As a business grows, the number of customers increase and the number of issues those customers have increases. The founders can no longer do all the customer support themselves like they did when the company was less than 5 people. A customer support team has to be built out. A ticketing process is created. Conditions are set for escalation to the development team.
This all sounds organized and clean, but numerous issues pop up. The biggest ones are seen by B2B businesses.
The first is that B2B use cases are by their nature uncommon outside of being a business that uses that product/service. You don't use Salesforce in your personal life. Salespeople use Salesforce. You don't use Netsuite for your personal finances. Accounting teams at big businesses use Netsuite. Those salespeople and accountants are unlikely to switch careers and join your customer support team so most people joining that team don't have prior experience with your product. They need to be trained. What's a good amount of time for that? 1 week? 2 weeks? 1 month?
I've never seen a training period longer than 2 weeks before they are expected to start talking to customers. Compare that to customers who have been using your product, or a competitor's product, for years and you have people on your support team with less product experience than the people they are supporting.
This leads to the second problem. Your development team also has less product experience than your customers. That can create a disconnect between what they intend and what customers expect. It is guaranteed that you will eventually get calls to your support team from customers who claim something is a bug when the software functions as intended. What happens then? The person on the support team is unsure of what to do, so they file a bug ticket that escalates to the development team. A developer will look at it eventually (maybe). Now you hit the problem that most B2B systems are large enough that no single developer will know all the requirements. That means the developer that looks at that ticket may not realize that everything functions as intended by the developer who built it. It can sometimes take hours of debugging for that realization to kick in.
You've spent a lot of time on all this and still have an angry customer. Awesome.
Now comes the third problem. Support is rarely put on a roadmap. Handling customer support is usually accounted for when planning development tasks, but things often fall behind in development. The result is that any time spent on support at all makes it less likely for a developer to complete their planned work by the time their boss expects it done. Any support ticket is treated as if it is in the way of the "real work". The support team feels like they're often being ignored. The development team complains how often they get interrupted from the support team. The resulting office politics can take many forms, but rarely are they productive.
None of these problems can be solved with a new process or a different ticketing system. They're solved by getting people to actually talk to each other.
The way that's worked for me is having developers go on support rotations. Every week, a different developer on a team pairs with someone on support for a bit (e.g. 2 hours). They go through the gnarliest customer issues together. If all we cared about was solving specific customer issues, this would seem like a waste of development time. This isn't done to just solve customer issues though. It has a host of other benefits.
The first is training for the person on the support team. Pairing with a developer will give them insight onto the design of the system and how things are intended to work. That will make up for the gap in product experience between that person and users. This will make them more effective at resolving every other customer issue on their own. They're happier because they're better enabled and customers are happier because their issues are more likely to actually be resolved.

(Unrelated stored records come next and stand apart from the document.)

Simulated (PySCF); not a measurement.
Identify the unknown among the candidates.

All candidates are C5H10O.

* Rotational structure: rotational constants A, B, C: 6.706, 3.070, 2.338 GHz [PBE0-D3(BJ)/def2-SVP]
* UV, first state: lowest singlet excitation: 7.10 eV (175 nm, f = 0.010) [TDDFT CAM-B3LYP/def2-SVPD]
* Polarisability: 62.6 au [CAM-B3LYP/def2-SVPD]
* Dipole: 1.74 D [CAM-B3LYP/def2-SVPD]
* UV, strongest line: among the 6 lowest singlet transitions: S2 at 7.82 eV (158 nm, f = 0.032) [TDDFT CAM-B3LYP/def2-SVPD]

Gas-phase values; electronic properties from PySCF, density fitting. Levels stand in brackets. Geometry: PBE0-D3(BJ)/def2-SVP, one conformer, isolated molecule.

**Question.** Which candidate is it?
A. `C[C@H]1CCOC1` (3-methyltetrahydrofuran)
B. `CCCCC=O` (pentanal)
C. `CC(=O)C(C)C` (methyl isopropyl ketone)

That benefit results in better classification of issues escalated to the development team. Instead of dealing with a host of bug tickets that were actually misunderstandings, the tickets get flagged as feedback (which actually gets looked at hopefully). The development team is now spending a lot less time on support than they were before, even when you account for the time being paired up.
The development team also builds a better intuition about how people use their software. Software requirements end up being better because of this understanding. Developers also make a ton of micro-decisions that are rarely covered in requirements, such as error logging or loading states. Those decisions are now better aligned with providing a better product to users.
The only downside that I've seen is that the people on your development team may be resistant to the idea. From the faces interviewers make after I talk about this, I'm pretty sure I've lost numerous job opportunities because of this idea. Yet, it doesn't take long to see the benefits. Your team will find that things run smoother after a couple months of support rotations, sometimes sooner. Find a way to overcome this initial resistance and you'll end up with a better product, better customer support, and happier users.